SAN FRANCISCO (CN) — A disclaimer in Facebook’s terms of service cannot shield it from a class action accusing it of using false metrics to inflate the value of its video advertising service, a federal judge ruled Friday.
“Facebook’s disclaimer is too vague to warn a reasonable consumer that Facebook may provide advertising metrics without properly vetting or auditing them for approximately two years,” U.S. District Judge Thelton Henderson wrote in denying in part and granting in part Facebook’s motion to dismiss.
Lead plaintiff Thomas Letizia sued Facebook in October 2016, claiming it gained an unfair advantage by overstating the average time viewers watched video ads by 60 to 80 percent. Menlo Park-based Facebook acknowledged in September 2016 that it had miscalculated two key metrics by leaving out views that lasted less than three seconds.
Henderson dismissed unfair competition and injunctive relief claims against Facebook without prejudice, but refused to dismiss a breach of implied duty claim. He also threw out a quasi-contract claim with prejudice.
During a hearing in June, Facebook attorneys argued the company can’t be liable for a “software error” because its terms of service state that Facebook does “not guarantee” its service “will always be safe, secure, or error-free.”
Its attorney Ashok Ramani said Facebook does not assert the warning will shield it from all liability, but that in the case of a software error, the disclaimer should apply.
Henderson found the disclaimer too broad, and that it was not clear whether the false metrics resulted from a software bug.
“The Court finds it unclear whether the cause of Facebook’s alleged mistake falls within the scope of a ‘software error,’” Henderson wrote in the 24-page ruling.
He refused to dismiss a state law claim of unfair competition on that basis, but instead dismissed the claim without prejudice for lack of standing. He found the plaintiff advertisers failed to adequately allege they relied on false data when purchasing ads.

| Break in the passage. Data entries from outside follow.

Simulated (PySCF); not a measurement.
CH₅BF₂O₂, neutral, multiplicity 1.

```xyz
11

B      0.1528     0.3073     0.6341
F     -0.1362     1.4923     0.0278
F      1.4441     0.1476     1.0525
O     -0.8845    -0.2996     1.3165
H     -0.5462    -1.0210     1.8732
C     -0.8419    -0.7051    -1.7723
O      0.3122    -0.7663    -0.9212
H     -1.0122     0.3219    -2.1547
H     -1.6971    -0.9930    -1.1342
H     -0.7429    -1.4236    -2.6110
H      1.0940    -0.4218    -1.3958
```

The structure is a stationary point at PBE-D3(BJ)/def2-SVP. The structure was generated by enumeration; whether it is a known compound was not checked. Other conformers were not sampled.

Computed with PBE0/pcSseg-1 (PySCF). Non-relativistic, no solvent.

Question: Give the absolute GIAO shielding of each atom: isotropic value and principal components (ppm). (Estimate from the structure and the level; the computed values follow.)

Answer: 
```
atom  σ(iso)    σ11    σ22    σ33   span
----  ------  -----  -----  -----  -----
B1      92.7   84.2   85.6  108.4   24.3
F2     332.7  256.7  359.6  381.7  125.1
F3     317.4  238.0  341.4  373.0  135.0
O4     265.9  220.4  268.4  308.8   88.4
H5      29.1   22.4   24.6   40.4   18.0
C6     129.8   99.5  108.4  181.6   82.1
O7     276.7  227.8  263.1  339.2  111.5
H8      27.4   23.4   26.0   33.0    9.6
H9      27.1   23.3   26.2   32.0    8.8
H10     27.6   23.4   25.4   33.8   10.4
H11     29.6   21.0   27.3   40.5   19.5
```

Turning to a breach of implied duty claim, Henderson rejected Facebook’s argument that it had no contractual or implied duty to provide viewership data, let alone accurate data.
He also refused to accept arguments that Facebook provided the performance metrics as “a free, complimentary service” or gift to advertisers.
“Here, there is no doubt that Facebook had been providing advertising metrics to plaintiffs as part of its advertising services,” Henderson wrote, as the contract specifically referred to “use of the self-service advertising interface.”
But he denied the advertisers’ claim for injunctive relief, finding they failed to show a “real or immediate” threat of future injury, since Facebook has corrected the problem that was skewing its data.
He dismissed a quasi-contract claim, finding “there cannot be a claim based on quasi contract where there exists between the parties a valid express contract covering the same subject matter,” citing the 2015 ruling in Smith v. Allmax Nutrition from the Eastern District of California.
The plaintiffs have until Aug. 14 to file an amended complaint.
Facebook spokeswoman Vanessa Chan said in an email: “We’re pleased with the court’s decision to dismiss these claims. The case has no merit, and we will continue to defend ourselves vigorously.”
Facebook, the world’s most popular online social network, boasts of 1.94 billion active users each month, according to its website. The company, launched in 2004 by Harvard dropout Mark Zuckerberg, was valued at $435 billion in April, according to Forbes.
Facebook earns more than 95 percent of its revenue from advertising, according to Letizia’s complaint.
Facebook’s attorney Ramani and plaintiffs’ attorney Gregory Rueb did not return phone calls seeking comment Friday afternoon.
Ramani is with Keker Van Nest & Peters in San Francisco; Rueb with Rueb & Motta in Concord, California.